'"Spartanische Pimpfe": The Importance of Sparta in the Ideology of the Adolf Hitler Schools'
in Sparta in Modern Thought. Politics, History and Culture, ed. Stephen Hodkinson, Ian Macgregor Morris, Swansea (Classical Press of Wales) 2012, pp. 315-42.
In 1940, the Adolf-Hitler-School presses in Kempten printed a history-textbook written by the well-known archaeologist and AHS-Erzieher Otto-Wilhelm von Vacano, entitled Sparta: Der Lebenskampf einer nordischen Herrenschicht (‘Sparta: The Life-Struggle of an Aryan Master-Race’). The work was endorsed by the schools’ Chief Inspector, Kurt Petter, with the aim that Sparta should provide a paradigm for pupils, helping them to build the Führer’s ‘Thousand-Year Reich’ by historical example; Sparta’s failures were to be avoided, and her successes emulated.
This article explores the ways in which Vacano’s treatment of Sparta can be seen as paradigmatic of the way in which all school subjects were distorted by the Nazis’ ‘new pedagogy’ in order to fulfil the fundamental aims of Hitler and the Nazi leadership, moulding the young in conformity with National Socialist principles. Vacano’s work also implicitly encouraged pupils both to identify themselves with young Spartans, and to see their Adolf-Hitler-School education as a contemporary continuation of ancient Spartan methods.

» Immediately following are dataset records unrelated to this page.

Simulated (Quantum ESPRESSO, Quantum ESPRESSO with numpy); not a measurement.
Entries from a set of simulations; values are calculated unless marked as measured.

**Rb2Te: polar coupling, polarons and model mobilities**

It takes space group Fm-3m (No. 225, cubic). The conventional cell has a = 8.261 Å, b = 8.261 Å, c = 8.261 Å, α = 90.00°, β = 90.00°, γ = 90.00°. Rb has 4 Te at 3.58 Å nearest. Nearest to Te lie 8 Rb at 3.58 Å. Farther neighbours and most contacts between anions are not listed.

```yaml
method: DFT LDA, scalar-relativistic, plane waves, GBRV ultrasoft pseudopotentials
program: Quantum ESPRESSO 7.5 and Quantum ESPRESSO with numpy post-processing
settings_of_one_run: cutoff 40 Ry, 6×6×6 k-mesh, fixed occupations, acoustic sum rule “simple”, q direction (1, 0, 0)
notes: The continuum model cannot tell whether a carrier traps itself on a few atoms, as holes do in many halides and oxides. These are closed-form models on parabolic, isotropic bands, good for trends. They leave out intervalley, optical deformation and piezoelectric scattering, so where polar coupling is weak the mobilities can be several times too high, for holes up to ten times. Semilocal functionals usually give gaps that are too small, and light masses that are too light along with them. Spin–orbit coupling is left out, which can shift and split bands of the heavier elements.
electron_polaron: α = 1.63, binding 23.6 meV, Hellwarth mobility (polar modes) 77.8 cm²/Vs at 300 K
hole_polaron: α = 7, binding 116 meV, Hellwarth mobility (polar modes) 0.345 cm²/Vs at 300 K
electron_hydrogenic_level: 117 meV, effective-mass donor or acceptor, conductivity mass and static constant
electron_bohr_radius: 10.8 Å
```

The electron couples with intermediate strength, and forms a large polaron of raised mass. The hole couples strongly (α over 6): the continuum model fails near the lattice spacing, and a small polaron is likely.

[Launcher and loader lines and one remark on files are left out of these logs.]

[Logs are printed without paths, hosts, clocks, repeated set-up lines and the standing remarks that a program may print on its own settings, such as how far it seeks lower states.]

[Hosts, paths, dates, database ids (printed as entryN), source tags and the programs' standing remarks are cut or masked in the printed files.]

This paper represents an edited and substantially revised version of a prize-winning MPhil thesis which was submitted to Cambridge University’s Faculty of Classics for examination in June 2008, and subsequently prepared for publication in 2009. Sparta in Modern Thought is a publication sponsored by the University of Nottingham’s AHRC-funded research project, ‘Sparta in comparative perspective, ancient to modern: history, historiography and classical tradition’.